Let us now discuss Christianity, the faith of our ancestors. For the love of them, I have always tried to believe, but the gift of faith has not been given to me. Still, the desire is genuine, and that at least I can try to justify.
You yourself provide my first argument. It is no small virtue that Christianity short circuits the dualistic spirituality you were just describing. Christianity reconciles paganism and Judaism, because it is in fact paganized Judaism. The transcendent One ratifies our love of the little and particular. For when God humbled Himself to commune with us, He did it not by drawing us out of the world of humanity but by entering into it, making Himself a particular human person to be related to as such.
That’s all well and good, but already we see the reason you cannot be more than a theoretical Christian. You want to be a Christian because you love your ancestors, but they were Christians because they loved Christ. What you have given is a reason to love the idea of loving Christ, because relating to God in a certain way validates that way of relating in general, but not any indication that you yourself find Jesus Christ lovable, probably because you do not. If you’re like most people, you can’t help but hate Him.

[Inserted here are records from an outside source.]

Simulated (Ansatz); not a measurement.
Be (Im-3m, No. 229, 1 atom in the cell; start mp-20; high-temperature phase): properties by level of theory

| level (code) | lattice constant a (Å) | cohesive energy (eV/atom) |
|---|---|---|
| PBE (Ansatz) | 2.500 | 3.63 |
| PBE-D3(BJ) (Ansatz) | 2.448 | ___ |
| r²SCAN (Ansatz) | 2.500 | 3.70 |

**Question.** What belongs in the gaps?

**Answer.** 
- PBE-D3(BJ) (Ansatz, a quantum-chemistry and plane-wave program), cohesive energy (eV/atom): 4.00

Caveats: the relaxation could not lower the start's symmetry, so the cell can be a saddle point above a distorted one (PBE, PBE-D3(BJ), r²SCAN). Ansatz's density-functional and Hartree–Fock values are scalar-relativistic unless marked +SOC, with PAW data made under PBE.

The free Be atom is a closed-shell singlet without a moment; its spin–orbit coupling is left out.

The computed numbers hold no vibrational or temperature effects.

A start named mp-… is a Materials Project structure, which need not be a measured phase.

Nothing breeds resentment more than a sense that one is indebted to someone else. Men always hate their creditors, especially when the debt is waived, and thus transferred to the plane of moral superiority! And is this not the one thing we have been drilled to believe about Jesus, that we are in His debt, eternally in His debt, that there is no way we can even hope to rectify this degrading condition? That even our own moral improvement only makes us owe Him more? Were they honest, I’m sure more than 9 people out of 10 find this idea Bad News rather than Good News.
But this brings me to the second argument for Christianity–that in it one must forever give up the hope of enjoying “righteousness”, as you call it, or “self-righteousness” as I would call it. One must forever make do with borrowed righteousness, with never being better than others, but at most more gifted.
If it were true that Christianity could cause men to renounce righteousness, that would be a remarkable feat indeed, for men covet this pleasure above all others. To stand before the reprobate, the “racist” or the “sexist”, glaring with bulging eyes, accusatory finger outstretched, to say “how dare you!”, it’s the best thing in life. The euphoria induced by certain drugs is the only experience to which it could be compared, and righteousness is more intense and addictive than any drug. When a man has tasted sweet righteousness, he will do anything to experience it again.
If what you say is true, then this craving for moral superiority and indignation must be countered. What would a society be like where everyone was locked in a race with everyone else, each person trying to position himself to condemn all his neighbors? It would be a nightmare. Fortunately, people will renounce this pleasure. The fact that there was once a Christendom proves it.
History in fact tells us something different, that Christian civilization is uniquely susceptible to the pharisaical arms race. Having to live for so long without the assured intrinsic righteousness other peoples take for granted, when Christians were granted the slightest taste, they completely lost their heads, like non-drinkers with no tolerance for alcohol.
Why do people call WWII “the good war”? We bombed civilians, incarcerated citizens, atomized cities of defenseless civilians in an already prostrate foe, made the outrageous insistence of surrender without terms, all so that Joseph Stalin could be lord of Eurasia. Yet we look back to this time with pride and relish, because for a short moment in time, our Jewish cultural masters shared with us their precious righteousness. For once, we were not ignorant bigots but righteous men on a holy crusade against Hitler. Is it a coincidence that the West rejected Christianity so soon after WWII? Having had the slightest taste of sweet righteousness, they were hooked, would do anything for another hit. The next generation, consumed with jealousy of their fathers, rushed to Jew-approved Social Justice movements. What was the Civil Rights movement but an exercise in Nazi-hunting, a craving for that glow of moralistic certainty they think their fathers must have enjoyed while incinerating the women and children of Dresden? The point was never to help blacks, but to hunt down racists, people who could be identified, shrieked at, and destroyed in an orgy of sweet, sweet righteousness. And so it goes on today, with Social Justice making more and more outrageous demands. Often the Nazi enemy retreats so fast he must be pursued, and escalation must proceed beyond all reason (mentally ill men in the women’s restroom?) just to get the slightest pushback, and with it that delicious frisson of righteousness.
I don’t deny that this is a danger for Christian peoples. Hedonism offers the pleasure of indulgence. Pharisaism offers the pleasure of self-righteousness. Christianity offers neither. Leftism offers both. It’s no wonder so many have traded Christianity for Social Justice. But there is at least this to be said for Christianity, that it won’t coexist, at least not for long, with Social Justice Pharisaism. Having embraced the latter, Westerners find it impossible to hold onto the former.
That’s small comfort, but I grant it. Christianity is certainly a finer thing than anything that can coexist comfortably with Social Justice. Like you, I wish I could be a Christian; I know my ancestors would have wanted it. Only some are given faith, but even the desire for faith is a great gift, one that I will guard and cling to.